Russia, Ukraine blame each other over failed evacuation

| Updated: March 06, 2022 08:36:45


Fire is seen in Mariupol at a residential area after shelling amid Russia's invasion of Ukraine March 3, 2022, in this image obtained from social media. Twitter @AyBurlachenko via REUTERS Fire is seen in Mariupol at a residential area after shelling amid Russia's invasion of Ukraine March 3, 2022, in this image obtained from social media. Twitter @AyBurlachenko via REUTERS

Russia and Ukraine blamed each other on Saturday for a failure to provide safe passage to civilians fleeing two cities besieged and bombarded by Russian forces, on the 10th day of a war that has fuelled Europe's biggest humanitarian disaster in decades.

The war, which began with Russia's invasion on Feb 24, has sent nearly 1.5 million refugees fleeing westward into the European Union and provoked unprecedented international sanctions on Moscow and warnings of a global recession.

The Russian defence ministry said its units had opened humanitarian corridors near the cities of Mariupol and Volnovakha, which have been encircled by its troops.

But in Mariupol, the city council said Russia was not observing the ceasefire and it asked residents to return to shelters and await further information on evacuation.

Russia's defence ministry accused Ukrainian "nationalists" of preventing civilians from leaving, RIA news agency reported.

The southeastern port has endured heavy bombardment, a sign of its strategic value to Moscow due to its position between Russian-backed separatist-held eastern Ukraine and the Black Sea Crimean peninsula, which Moscow seized from Ukraine in 2014.

"This night the shelling was harder and closer," a staff member from Doctors without Borders/Medecins sans Frontieres (MSF) said, according to the aid agency. There was still no power, water, heating or mobile phone links and food was scarce.

The Ukrainian government said the plan was to evacuate around 200,000 people from Mariupol and 15,000 from Volnovakha.

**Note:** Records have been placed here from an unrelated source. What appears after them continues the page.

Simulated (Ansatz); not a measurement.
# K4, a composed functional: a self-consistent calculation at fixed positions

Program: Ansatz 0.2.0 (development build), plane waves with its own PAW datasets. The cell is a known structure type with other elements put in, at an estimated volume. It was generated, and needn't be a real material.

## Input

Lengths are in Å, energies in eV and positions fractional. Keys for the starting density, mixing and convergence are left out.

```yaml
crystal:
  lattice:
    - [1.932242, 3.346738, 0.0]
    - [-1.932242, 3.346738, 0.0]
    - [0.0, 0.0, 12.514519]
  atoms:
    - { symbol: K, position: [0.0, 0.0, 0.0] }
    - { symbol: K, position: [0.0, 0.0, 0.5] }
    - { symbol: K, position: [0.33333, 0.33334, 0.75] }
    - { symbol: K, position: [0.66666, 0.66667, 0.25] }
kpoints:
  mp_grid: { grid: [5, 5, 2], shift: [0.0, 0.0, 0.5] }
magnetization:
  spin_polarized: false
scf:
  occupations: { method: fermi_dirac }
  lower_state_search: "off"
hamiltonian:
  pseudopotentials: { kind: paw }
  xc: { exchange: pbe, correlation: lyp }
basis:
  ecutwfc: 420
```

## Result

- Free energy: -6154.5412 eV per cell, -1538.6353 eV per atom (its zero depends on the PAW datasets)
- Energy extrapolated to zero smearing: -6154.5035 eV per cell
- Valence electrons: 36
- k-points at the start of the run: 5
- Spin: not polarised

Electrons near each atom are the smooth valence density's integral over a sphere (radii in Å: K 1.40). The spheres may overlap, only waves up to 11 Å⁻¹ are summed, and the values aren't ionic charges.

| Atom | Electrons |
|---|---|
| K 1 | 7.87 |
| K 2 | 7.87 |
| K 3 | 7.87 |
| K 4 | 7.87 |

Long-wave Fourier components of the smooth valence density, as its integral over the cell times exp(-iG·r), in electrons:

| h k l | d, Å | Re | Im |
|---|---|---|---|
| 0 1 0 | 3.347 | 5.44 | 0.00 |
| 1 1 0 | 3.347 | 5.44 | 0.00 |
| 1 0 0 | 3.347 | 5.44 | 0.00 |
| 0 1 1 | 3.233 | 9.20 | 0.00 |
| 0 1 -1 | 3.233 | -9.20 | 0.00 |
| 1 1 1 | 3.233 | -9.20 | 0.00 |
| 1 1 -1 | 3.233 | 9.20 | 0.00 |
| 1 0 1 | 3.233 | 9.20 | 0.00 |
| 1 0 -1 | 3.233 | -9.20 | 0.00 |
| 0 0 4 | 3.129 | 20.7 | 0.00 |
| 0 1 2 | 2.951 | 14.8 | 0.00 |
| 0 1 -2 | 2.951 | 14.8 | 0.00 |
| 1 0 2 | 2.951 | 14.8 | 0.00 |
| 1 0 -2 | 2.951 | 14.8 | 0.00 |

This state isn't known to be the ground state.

Only 17 people were evacuated from Mariupol on Saturday and no one had left Volnovakha, Tass cited pro-Russian separatists as saying.

HUMANITARIAN DISASTER

Despite the limited ceasefire plans, the Russian defence ministry said a broad offensive would continue in Ukraine, where it denies targeting civilians or invading, calling its actions a "special military operation".

Russian forces were carrying out strikes on military infrastructure and forces from separatist-held Donetsk were tightening the encirclement of Mariupol, Defence Ministry spokesman Igor Konashenkov said.

Aid agencies have warned of a humanitarian disaster across the country. The number of refugees could rise to 1.5 million by the end of the weekend from a current 1.3 million, the head of the United Nations refugee agency said on Saturday.

Women and small children crossed at the Medyka checkpoint in southeastern Poland in freezing conditions. A man crossing the other way yelled at the crowd that men should return to Ukraine and fight.

One woman, struggling to carry half a dozen bags, wept when the snacks she had packed for her and her young son, who was clutching a green dinosaur toy, fell to the ground. She gave the boy a bag to carry as they trudged slowly on.

President Vladimir Putin's decision to invade has drawn worldwide condemnation. Officials in Ukraine have reported thousands of dead and wounded civilians.

Moscow says its aim is to disarm its neighbour, counter what it views as NATO aggression and capture leaders it calls neo-Nazis. On Saturday it accused the West of acting like a bandit and threatened to retaliate without giving details.

"As you understand, there must be a corresponding response to economic banditry," Kremlin spokesman Dmitry Peskov said. read more

The conflict has also shaken international diplomacy over Iran's nuclear programme, one of the few areas where Russia and the United States had been working together to curb what the West suspects is an Iranian plan to develop nuclear arms.

Russian Foreign Minister Sergei Lavrov said on Saturday the new Western sanctions imposed on his country had become a stumbling block for clinching a nuclear deal with Iran.

A senior Iranian official told Reuters the Russian stance was not helpful.